Fees introduced for civil disputes in Family Court
The Family Court is about to introduce fees.
Thursday, 31 May, 2012 – 15:03
Fees being introduced for civil disputes in the Family Court will help to better focus its resources, Courts Minister Chester Borrows said today.
The new fees are only for applications for division of assets and child care arrangements and come into effect on 1 July 2012.
Mr Borrows said that a fee waiver regime was being retained to ensure people with limited means had access to the Court. Fees do not apply for domestic violence cases, such as protection orders, or care and protection applications.
“Until now, the Family Court only charged fees for divorce applications. Introducing fees for civil disputes brings it in line with other courts in New Zealand and with family jurisdictions in Australia and England,” says Mr Borrows.
An application relating to child care arrangements will cost a flat fee of $220 with no hearing costs. While an application relating to the division of assets will cost $700, there is also a hearing fee of $906 for each half day. The hearing fee is based on the equivalent fee in the District Court.
“Targeted fees provide an incentive for people to deal with their relationship problems outside of Court, where possible,” Mr Borrows says. “Avoiding court and litigation is usually better for the people involved, and it’s certainly better if children can be kept out of the court process.
“We want the Family Court focused on the people who need judicial involvement and judgments about cases.
“There are a number of other resolution approaches people can use outside of court, including mediation.
“Family Court costs have increased over 70 per cent to $142 million over the past six years and we want people to realise Court processes are costly and should only be used as a last resort. It’s sensible that people contribute toward that cost,” Mr Borrows says.
In my experience as McKenzie friend, I’ve seen quite a few child care cases where the mother filed a new application relatively shortly after decisions were made in a full hearing. From July, such mothers will think twice before applying as they’ll also have to consider potential hearing costs on top of application fees.

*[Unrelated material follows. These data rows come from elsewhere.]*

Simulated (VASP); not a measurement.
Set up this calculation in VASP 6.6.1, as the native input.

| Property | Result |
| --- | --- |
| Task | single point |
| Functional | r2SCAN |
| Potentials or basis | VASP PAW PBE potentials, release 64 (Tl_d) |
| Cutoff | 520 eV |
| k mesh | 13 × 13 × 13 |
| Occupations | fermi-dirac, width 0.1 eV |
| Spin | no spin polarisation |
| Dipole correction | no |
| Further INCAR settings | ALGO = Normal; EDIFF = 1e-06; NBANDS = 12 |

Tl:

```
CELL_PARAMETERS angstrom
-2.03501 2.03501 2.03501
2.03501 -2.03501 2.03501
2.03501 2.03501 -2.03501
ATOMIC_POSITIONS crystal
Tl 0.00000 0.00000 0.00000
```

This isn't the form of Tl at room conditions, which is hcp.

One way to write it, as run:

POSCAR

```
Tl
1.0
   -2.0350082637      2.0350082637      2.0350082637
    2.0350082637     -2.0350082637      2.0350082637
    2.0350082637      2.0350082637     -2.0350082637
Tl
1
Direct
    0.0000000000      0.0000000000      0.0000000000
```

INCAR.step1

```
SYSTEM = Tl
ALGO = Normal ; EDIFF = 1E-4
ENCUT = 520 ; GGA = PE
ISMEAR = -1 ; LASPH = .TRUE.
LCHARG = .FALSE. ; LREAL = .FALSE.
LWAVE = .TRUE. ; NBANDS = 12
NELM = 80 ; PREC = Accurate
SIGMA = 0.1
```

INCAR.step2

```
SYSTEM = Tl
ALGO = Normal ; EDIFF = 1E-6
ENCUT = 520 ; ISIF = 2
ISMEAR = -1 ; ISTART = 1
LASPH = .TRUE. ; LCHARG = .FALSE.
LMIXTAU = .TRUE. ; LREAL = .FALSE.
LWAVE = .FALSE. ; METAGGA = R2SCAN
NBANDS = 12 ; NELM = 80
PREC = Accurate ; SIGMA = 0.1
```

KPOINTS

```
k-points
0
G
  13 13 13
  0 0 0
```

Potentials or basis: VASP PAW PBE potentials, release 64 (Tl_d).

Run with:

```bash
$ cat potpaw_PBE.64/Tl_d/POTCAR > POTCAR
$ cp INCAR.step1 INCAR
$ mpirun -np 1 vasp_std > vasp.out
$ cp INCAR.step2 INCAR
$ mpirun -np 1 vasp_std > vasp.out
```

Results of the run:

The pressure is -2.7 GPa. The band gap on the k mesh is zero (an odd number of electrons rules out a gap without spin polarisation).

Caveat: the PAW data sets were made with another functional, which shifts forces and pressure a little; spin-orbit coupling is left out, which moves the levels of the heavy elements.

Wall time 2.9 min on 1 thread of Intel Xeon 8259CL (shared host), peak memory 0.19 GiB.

However, it is really frustrating that the court doesn’t also make their rulings enforceable. As most of you here know, if the family court made an order outlining child care arrangements and one party breaks the agreement, the other party cannot request police for assistance to enforce the order. Instead, one will have to go back to court and apply for a warrant to enforce contact.
It will be interesting to see how the fees apply in these cases.